NYC Council Passes Bias-Based Profiling Bill
 

A Message from CEA President Roy Richter

This morning (June 27), at 2:35 a.m., the New York City Council passed Intro. No. 1080 by a vote of 34 to 17. This legislation creates a revised definition of “bias-based profiling” and grants a private right of action to any person stopped by police on the basis of description. I had the opportunity to debate the Bill’s lead sponsor, Councilman Jumaane Williams, on NY1’s Inside City Hall this past Tuesday night.

Video is also available onthe NYPDCEA You Tube Channel at: www.youtube.com/watch?v=C5HxYvTFgRU

Below is a copy of the CEA Press Release on this legislation. The Mayor is expected to veto this Bill and the NYC Council will attempt to override the veto at their next meeting tentatively scheduled for July 25, 2013.  A total of 34 votes are required to override a mayoral veto.

Fraternally,
Roy 


FOR IMMEDIATE RELEASE

NYPD CAPTAINS ENDOWMENT ASSOCIATION
URGES MAYORAL VETO OF NEW YORK CITY COUNCIL
INTRO. NO. 1080 – a/k/a “POLICE BLINDFOLD BILL”

The New York City Council Passed a Bill that Imposes Civil Liability on Police Officers
Who Relay Descriptions of Suspects that Includes Age, Gender, Color or Disability

Roy Richter, President of the NYPD Captains Endowment Association said, “Today the New York City Council passed a law that defies common sense and places all of New York City in danger. No matter how well intentioned the members of the City Council may be, their action today in passing Intro. No. 1080 is quite simply wrong.”

Passage of Intro. No. 1080 – the Bias-Based Profiling Bill, otherwise known as the “Police Blindfold Bill,” outlaws and creates a new definition of “Bias-Based Profiling” and imposes civil liability upon police officers who stop criminal suspects if they use common descriptive terms such as age, color, gender, disability, or other descriptive terms.

The “Police Blindfold Bill” also attaches a presumption that an officer who stops a suspect, relying on a broadcast description, engaged in bias-based profiling. This presumption of bias-based profiling must be disproved by the officer in a civil lawsuit. Richter explained, “In other words a police officer is guilty until proven innocent! This legislation brands any officer who stops a criminal suspect on the basis of common descriptive terms as biased unless the officer proves otherwise – that is not just unfair, it is plain wrong.”

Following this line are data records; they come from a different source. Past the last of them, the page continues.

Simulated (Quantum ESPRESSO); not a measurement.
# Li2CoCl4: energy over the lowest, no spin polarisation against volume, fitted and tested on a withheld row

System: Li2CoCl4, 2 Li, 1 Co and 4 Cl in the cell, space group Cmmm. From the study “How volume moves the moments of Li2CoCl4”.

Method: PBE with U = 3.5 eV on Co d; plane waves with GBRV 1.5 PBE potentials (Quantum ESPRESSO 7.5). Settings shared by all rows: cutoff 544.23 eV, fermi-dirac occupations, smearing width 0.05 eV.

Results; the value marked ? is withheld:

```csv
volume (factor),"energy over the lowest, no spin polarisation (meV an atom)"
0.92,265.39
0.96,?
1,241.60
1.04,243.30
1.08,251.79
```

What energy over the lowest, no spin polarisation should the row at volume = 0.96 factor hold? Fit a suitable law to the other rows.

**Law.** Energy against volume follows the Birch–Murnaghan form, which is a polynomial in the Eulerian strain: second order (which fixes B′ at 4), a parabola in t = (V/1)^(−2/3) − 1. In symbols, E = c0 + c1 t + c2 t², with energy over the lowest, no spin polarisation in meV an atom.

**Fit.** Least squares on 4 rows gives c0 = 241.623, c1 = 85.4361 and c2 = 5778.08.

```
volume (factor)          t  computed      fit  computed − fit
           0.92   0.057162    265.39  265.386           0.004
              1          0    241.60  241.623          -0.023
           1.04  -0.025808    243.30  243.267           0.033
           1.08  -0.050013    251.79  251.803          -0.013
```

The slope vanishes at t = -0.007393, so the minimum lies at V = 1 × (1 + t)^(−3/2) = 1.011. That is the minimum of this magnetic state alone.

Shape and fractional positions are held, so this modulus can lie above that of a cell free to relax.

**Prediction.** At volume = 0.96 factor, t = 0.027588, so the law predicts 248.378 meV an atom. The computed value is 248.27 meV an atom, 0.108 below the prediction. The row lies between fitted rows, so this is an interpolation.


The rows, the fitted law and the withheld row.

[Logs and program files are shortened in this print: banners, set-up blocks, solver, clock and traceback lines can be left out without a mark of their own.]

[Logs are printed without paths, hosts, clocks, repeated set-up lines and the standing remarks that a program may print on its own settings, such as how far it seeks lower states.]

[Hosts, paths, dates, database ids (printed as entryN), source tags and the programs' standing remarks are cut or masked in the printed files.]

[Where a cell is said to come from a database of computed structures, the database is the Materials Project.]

“The New York City Police Department responds to over 4.5 million radio runs a year. The average uniformed officer on patrol has cause to stop about 2 persons every month in the performance of their duty. This “Police Blindfold Bill” gives an automatic Private Right of Action to each person stopped who fits the basic description of a perpetrator of a crime to sue the individual officer in civil court on the assumption the officer engaged in bias-based profiling. The law further makes the police officer liable for attorney and expert witness fees. Our previous advertisement placed in local newspapers of a police officer standing in Times Square and wearing a blindfold placed a practical image to the impact this legislation will have on policing in New York City.”

The CEA urges the Mayor to VETO this legislation and calls upon the public to contact their local New York City Councilperson to express their outrage at the public safety danger this legislative action has placed the public and police officers in. The members of the City Council need to be told to keep politics out of policing!